What makes the Iris Pro 5200 special is the use of an additional layer in the memory hierarchy – 128MB of external DRAM (eDRAM), which can be viewed as some sort of L4 cache (it doesn't act quite like an L4 cache, as it can be bypassed, but that detail isn't very important in this discussion). This means that the Iris Pro 5200 has normal access to 25.6 GB/s of DDR3 bandwidth and additional 50 GB/s when the data can be cached.

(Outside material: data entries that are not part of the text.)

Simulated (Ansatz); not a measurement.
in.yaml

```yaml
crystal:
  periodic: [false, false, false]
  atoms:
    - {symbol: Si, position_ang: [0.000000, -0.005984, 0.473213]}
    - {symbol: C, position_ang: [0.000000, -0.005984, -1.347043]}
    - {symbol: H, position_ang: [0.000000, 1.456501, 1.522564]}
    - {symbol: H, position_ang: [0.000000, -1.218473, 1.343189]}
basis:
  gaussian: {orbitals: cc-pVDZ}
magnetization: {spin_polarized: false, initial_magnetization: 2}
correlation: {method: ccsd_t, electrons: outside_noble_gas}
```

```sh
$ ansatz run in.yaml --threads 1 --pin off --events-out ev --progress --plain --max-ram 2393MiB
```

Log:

Newer memory standards are being developed in order to raise the available bandwidth. DDR4 promises clockspeeds up to 3.2 GHz in four channel configurations [37], which provides 102.4 GB/s of bandwidth on a 64-bit interface. For GPUs, AMD was the first to employ High Bandwidth Memory (HBM) on its Radeon Fury X GPU [38], which uses a much wider 1024-bit interface at 1 GHz, which, when arranged in four stacks, gives 512 GB/s of bandwidth. Power and/or cost currently prevent wide adoption of these faster solutions, although that will definitely change with newer manufacturing processes.



**Figure 2.3:** Two main features of HSA (figure source: [39]). The figure has been cropped.

### 2.5 Heterogeneous System Architecture

Continuing the discussion on memory bandwidth, different computing units in a heterogeneous system employ either each their own memory, tailored for their needs, or employ a shared memory, which is usually a disadvantage to at least one of the different units.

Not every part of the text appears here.